The classmate, Chad Ludington, who said he often socialized with Kavanaugh as a student, said in a statement that the judge had been untruthful in testimony to the Senate Judiciary Committee when he denied any possibility that he had ever blacked out from drinking.

Ludington said that Kavan­augh had played down “the degree and frequency” of his drinking, and that the judge had often become “belligerent and aggressive” while intoxicated. Other former classmates have made similar claims.

Ludington, a professor at North Carolina State University who appears to have made small political contributions to Democratic candidates, said to The New York Times on Sunday that he had been told by the FBI’s Washington, D.C., field office that he should go to the bureau’s Raleigh, North Carolina, office on Monday morning. He said he intended to do that, so he could “tell the full details of my story.”

It was unclear whether the FBI would add Ludington’s accusations to the newly reopened background investigation into allegations of sexual misconduct against Kavanaugh, which has been limited in scope and time by the White House and Senate Republicans.

Even before Ludington’s statement, Democrats in Washington reacted with anger Sunday as the narrow scope of the new FBI background inquiry became clear, warning that it threatened to become a sham.

Sen. Mazie Hirono, a Hawaii Democrat on the Judiciary Committee, said on ABC’s “This Week” that any investigation that limits whom the FBI can interview and which leads agents can follow would be a “farce.”

Sen. Amy Klobuchar, a Minnesota Democrat who is also on the committee, described what she said was micromanaging from the White House: “You can’t interview this person, you can’t look at this time period, you can only look at these people from one side of the street from when they were growing up.”

“I mean, come on,” she said on CNN’s “State of the Union.”

The White House agreed Friday to order the FBI to conduct a “limited” one-week, supplemental background check of Kavanaugh after a small number of Republicans joined Democrats in demanding an investigation into accusations of sexual misconduct.

White House officials have asked the FBI to interview four witnesses, a typical request in a background check.
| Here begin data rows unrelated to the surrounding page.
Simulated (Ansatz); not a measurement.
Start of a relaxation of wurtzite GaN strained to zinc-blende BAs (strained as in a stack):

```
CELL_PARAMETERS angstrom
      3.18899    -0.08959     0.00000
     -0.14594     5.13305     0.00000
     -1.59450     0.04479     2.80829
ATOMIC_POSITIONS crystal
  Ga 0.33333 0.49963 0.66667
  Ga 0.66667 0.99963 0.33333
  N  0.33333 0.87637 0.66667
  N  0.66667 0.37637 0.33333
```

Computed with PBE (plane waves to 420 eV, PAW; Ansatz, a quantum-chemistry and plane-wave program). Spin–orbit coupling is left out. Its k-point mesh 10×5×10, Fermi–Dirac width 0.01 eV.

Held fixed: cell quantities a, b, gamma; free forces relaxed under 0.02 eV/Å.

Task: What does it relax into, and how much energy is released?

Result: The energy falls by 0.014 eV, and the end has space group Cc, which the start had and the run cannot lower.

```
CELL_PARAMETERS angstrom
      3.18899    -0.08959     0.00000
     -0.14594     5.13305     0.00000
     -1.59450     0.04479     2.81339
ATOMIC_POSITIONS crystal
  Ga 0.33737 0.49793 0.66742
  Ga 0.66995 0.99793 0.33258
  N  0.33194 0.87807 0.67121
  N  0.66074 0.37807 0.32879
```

Sarah Huckabee Sanders, the White House press secretary, denied Sunday that the White House was playing any improper role in the process, saying that Don McGahn, the White House counsel, had “allowed the Senate to dictate” the terms of the investigation, and that Trump would stay out of it.

“The Senate is dictating the terms. They laid out the request, and we’ve opened it up,” she said, adding, “This can’t become a fishing expedition like the Democrats would like to see it be.”

In a tweet Sunday, President Donald Trump accused Democrats of playing politics and said they would never be satisfied with any inquiry.

“Wow! Just starting to hear the Democrats, who are only thinking Obstruct and Delay, are starting to put out the word that the ‘time’ and ‘scope’ of FBI looking into Judge Kavanaugh and witnesses is not enough,” he wrote. “Hello! For them, it will never be enough.”

Democrats have cast the initial list of those to be interviewed as falling short of a full examination of the allegations. The four witnesses are Mark Judge and P.J. Smyth, high-school friends of Kavanaugh; Leland Keyser, a high-school friend of one of Kavanaugh’s accusers, Christine Blasey Ford; and Deborah Ramirez, another of the judge’s accusers.

A lawyer for Ford, who Thursday recounted before the Judiciary Committee what she said was a rape attempt by a drunken Kavanaugh when they were in high school, said Sunday that she had not been contacted by the FBI.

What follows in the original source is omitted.